Two weeks into Zig ⚡
29 Aug 2023It has already been two weeks since I started trying Zig and I believe this is the moment to note things I like and don’t like about the language. As a disclaimer, this is not about which language is better than the other. I consider myself a polyglot software engineer and programming languages are mere tools helping us.
First, I have worked with many programming languages throughout the years including PHP, C#.NET, Java, Javascript, Golang. Nowadays, I work primarily with Rust, Golang, and Python. None of those tools is perfect and Zig is not going to be perfect either. That’s something I am well aware. Well, Even Ryan Dahl ended up unhappy with what he created a few years back (NodeJS).
I may not be a programming language design expert but I have seen a lot of patterns from different languages that I know what I want from a programming language.
For the past two weeks, I have been trying Zig by working through two small projects:
- zitcask: a basic implementation of the bitcask paper.
- monkey-zig: An implementation of the writing an interpreter in go book.
As you will notice on the Github repositories, things are not clean and tested as they should be. Given I am still learning Zig, I tend to try different patterns for the same thing just to feel the task and learn. These repositories are likely to be updated as I learn more about how a Ziguanas should behave 😂.
Things I like:
- Tagged unions are cool. Not the same as Rust pattern matching but it has kept the nostalgia at bay.

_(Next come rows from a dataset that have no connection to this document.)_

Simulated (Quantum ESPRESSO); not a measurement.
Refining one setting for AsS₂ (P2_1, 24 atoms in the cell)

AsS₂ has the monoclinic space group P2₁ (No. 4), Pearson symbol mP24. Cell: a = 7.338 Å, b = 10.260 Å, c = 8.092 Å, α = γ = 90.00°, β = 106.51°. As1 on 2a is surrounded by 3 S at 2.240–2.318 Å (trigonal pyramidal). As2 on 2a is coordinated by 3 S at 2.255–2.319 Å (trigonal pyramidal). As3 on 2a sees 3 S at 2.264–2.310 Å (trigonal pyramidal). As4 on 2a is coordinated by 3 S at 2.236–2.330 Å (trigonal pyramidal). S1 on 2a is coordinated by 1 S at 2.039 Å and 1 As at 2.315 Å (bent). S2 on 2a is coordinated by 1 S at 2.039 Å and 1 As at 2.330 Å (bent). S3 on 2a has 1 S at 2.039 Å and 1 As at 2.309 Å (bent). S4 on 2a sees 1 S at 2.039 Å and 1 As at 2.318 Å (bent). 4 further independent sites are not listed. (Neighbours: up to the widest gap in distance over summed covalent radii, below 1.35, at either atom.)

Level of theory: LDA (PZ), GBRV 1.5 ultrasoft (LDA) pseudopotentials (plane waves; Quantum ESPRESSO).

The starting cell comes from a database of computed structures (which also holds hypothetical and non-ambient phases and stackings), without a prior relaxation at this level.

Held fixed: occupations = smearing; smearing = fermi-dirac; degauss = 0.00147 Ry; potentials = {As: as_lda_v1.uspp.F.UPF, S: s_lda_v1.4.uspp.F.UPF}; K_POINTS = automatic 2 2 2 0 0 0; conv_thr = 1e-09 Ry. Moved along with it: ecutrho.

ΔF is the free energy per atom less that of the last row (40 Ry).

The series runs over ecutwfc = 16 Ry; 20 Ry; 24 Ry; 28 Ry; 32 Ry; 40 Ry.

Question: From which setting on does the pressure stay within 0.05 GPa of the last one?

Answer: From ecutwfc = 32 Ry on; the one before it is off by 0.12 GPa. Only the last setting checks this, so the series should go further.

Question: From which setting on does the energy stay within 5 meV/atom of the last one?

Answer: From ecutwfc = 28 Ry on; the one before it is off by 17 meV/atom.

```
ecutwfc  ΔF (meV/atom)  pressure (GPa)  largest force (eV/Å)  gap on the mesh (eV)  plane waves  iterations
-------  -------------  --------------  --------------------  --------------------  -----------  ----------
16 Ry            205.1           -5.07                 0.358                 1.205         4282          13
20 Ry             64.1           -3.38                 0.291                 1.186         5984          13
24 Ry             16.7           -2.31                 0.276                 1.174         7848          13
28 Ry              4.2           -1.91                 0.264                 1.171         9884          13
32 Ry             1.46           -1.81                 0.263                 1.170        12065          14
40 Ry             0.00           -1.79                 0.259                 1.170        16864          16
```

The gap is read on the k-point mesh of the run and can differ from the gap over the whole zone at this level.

- The lack of garbage collection is great, but having to manually clean up made me avoid heap allocation at all cost throughout. Something I don’t practice when writing Rust.
- The memory leak detector in tests is awesome, tracing back to where the allocation was made is definitely the icing on the cake.
- Introduction of types (
Vector
) for SIMD instructions.
Things I don’t like:
- There are many control flow constructs (loop, if, break) in the language, each only appropriate in certain contexts with some extra syntax.
- Compile time error messages were not helpful in understanding and fixing issues.
- I would like an alias for strings
[] cont u8
[] u8
types.
Overall, I have found Zig to be enjoyable to work with especially when you are coming from C programming. It offers a lot of cool things C is missing. I would not be surprised to see a wave of rewrites from C to Zig when it reaches 1.x.
In the meantime, I plan to use Zig to deepen certain areas of my system programming skills. Being a new language without many learning resources and reusable libraries, the learning experience is going to be more of “The Hard way” style. This is a good thing for my learning plans. The following are the Zig repositories I plan to study:
- Rheia: A Bitcoin implementation full of cool low-level stuff.
- TigerBeetle: A distributed financial accounting database.